This is our farm column from farmer Casey O’Neill. O’Neill is the owner operator of HappyDay Farms north of Laytonville, and a long time advocate for the cannabis community in Mendocino Co; more of his writing can be found here. The opinions expressed in this column are those of the writer. If you would like to submit a letter to the editor feel free to write to [email protected].
I’ve been thinking about the words that we use in relation to land and animals; tend, shepard, steward, husband. To live in ministry to something bigger than oneself, to serve the principles of growth in the joy of green abundance, of vibrant landscape, of happy animals. The wheel of the seasons turns as I stride through the days with a sense of purpose that drives me, sometimes to excess.
These long spring days are amazing, an exercise in the revelry of shared effort to bring crops to market and raise up the livestock that sustain our family and provide their manure to the landscape to bring about more and better forage in the seasons to come. I don’t know that I remember a spring so lush, so green.

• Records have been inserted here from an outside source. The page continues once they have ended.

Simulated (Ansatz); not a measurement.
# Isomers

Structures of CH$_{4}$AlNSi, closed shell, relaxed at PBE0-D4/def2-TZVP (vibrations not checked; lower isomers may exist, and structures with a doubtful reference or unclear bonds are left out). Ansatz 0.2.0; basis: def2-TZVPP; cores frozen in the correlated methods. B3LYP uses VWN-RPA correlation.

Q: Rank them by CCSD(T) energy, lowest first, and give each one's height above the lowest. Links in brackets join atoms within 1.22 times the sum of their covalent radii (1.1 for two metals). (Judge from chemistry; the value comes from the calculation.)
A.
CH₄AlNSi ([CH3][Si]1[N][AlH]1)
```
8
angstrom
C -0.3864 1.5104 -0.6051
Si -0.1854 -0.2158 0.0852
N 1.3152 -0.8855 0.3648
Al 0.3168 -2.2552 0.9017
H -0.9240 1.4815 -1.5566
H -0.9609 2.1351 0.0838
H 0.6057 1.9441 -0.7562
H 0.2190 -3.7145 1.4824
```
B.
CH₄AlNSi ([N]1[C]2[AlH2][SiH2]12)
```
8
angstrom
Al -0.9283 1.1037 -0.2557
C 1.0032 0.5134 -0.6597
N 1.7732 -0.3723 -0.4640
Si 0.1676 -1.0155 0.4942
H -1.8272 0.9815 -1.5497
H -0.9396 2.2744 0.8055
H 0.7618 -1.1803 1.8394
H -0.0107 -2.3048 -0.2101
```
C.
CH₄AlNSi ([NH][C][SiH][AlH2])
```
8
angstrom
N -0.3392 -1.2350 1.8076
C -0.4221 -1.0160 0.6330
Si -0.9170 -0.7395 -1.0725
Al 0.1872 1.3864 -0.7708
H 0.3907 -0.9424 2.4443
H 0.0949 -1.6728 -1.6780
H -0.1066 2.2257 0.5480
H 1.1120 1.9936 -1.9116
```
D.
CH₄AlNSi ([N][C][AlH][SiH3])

This is the year I really take note of the perennials, and come to understand their capacity and worth in a new light. The fruit trees, bushes, roses, peonies and other plant species have made use of the heavy rains and snow this winter to explode in growth that takes my breath away. When I plant, I have a vision for what the end result will be, but this spring has exceeded my hopes and left me feeling a deep comfort of “it’s working!”
As the landscape begins to dry out, we spend a good portion of our time working with water, directing it through the irrigation lines and timers to arrive in the soil and nourish the plants. Tending to water is a complex ministry that can confound and befuddle, and that I often take for granted when it’s working well, so that it seems like I only focus on it when it’s a problem. I’ve been reminding myself to be grateful for water, for the systems that bring it to where I want it to be, for water is life.
In the seventeen years since I first built my cabin, in a clearing just off the driveway, a couple hundred yards from the house where I was born and raised, the land around me has changed so much. Part of this is my doing, our doing, as we work in concert as a family, but part of it is the natural change of the landscape as trees grow and some die and break in the storms of winter. A lifetime lived on this land begins to give me a sense of how much things change, yet how they stay the same. Water flows, drips, seeps, and then, in summer, ebbs away. We build ponds to hold the abundant winter rains, and use this water to farm, to tend the landscape.
There is an oak just outside my house that has become like an old friend. When I first built the cabin it was a small, stunted tree growing in rocky ground right up against a driveway. I moved the driveway further away from the house and built a compost pile near it to feed the garden I had begun. Over the years the tree received water and fertility as we tended the space; at its base now grow rosebush, daphne, rosemary and a bed of tulips.

As the years melt away, the oak grows, spreading its branches across the space that is the heart of our garden, closest to our front door. The beds that Amber uses to grow flowers for bouquets are closest, along with the roses, mulberry bush, cherry tree and the grape arbor that now shades the porch in summer. Each year the oak provides a little more afternoon shade to the house, and I can see that in ten years time or so it will shade the house completely during the summer, offering a welcome respite from the heat of the sun. Even now it shades the porch, working in concert with the grape arbor to create a cool oasis that we relish. The wisteria creeps up the arbor, sending the scent of early spring flowers into our nostrils and striking our eyes with their beauty.
The old saying goes that the best time to plant an orchard is ten years ago, and while this adage rings true, there is also no time like the present. Though our cropping system is based on rapid-rotation intensive plantings that cycle through the seasons, I pay more and more attention to the perennials with each passing year. We work hard to manage the short cycles of salad mixes and root crops, the slightly longer passages of cannabis, tomatoes, peppers, cukes and squash, yet the perennials persist through it all.
Each year I try to plant more things that need less tending, and when I find a sunny winter day I haul the compost that the rabbits make with their manure, straw bedding, and green matter from the gardens, to fertilize the dormant plants so that they will awaken strong and vibrant in the spring. I love seeing the growth each year, and it drives me to support it in a cycle of affirmation and love. As always, much love and great success to you on your journey!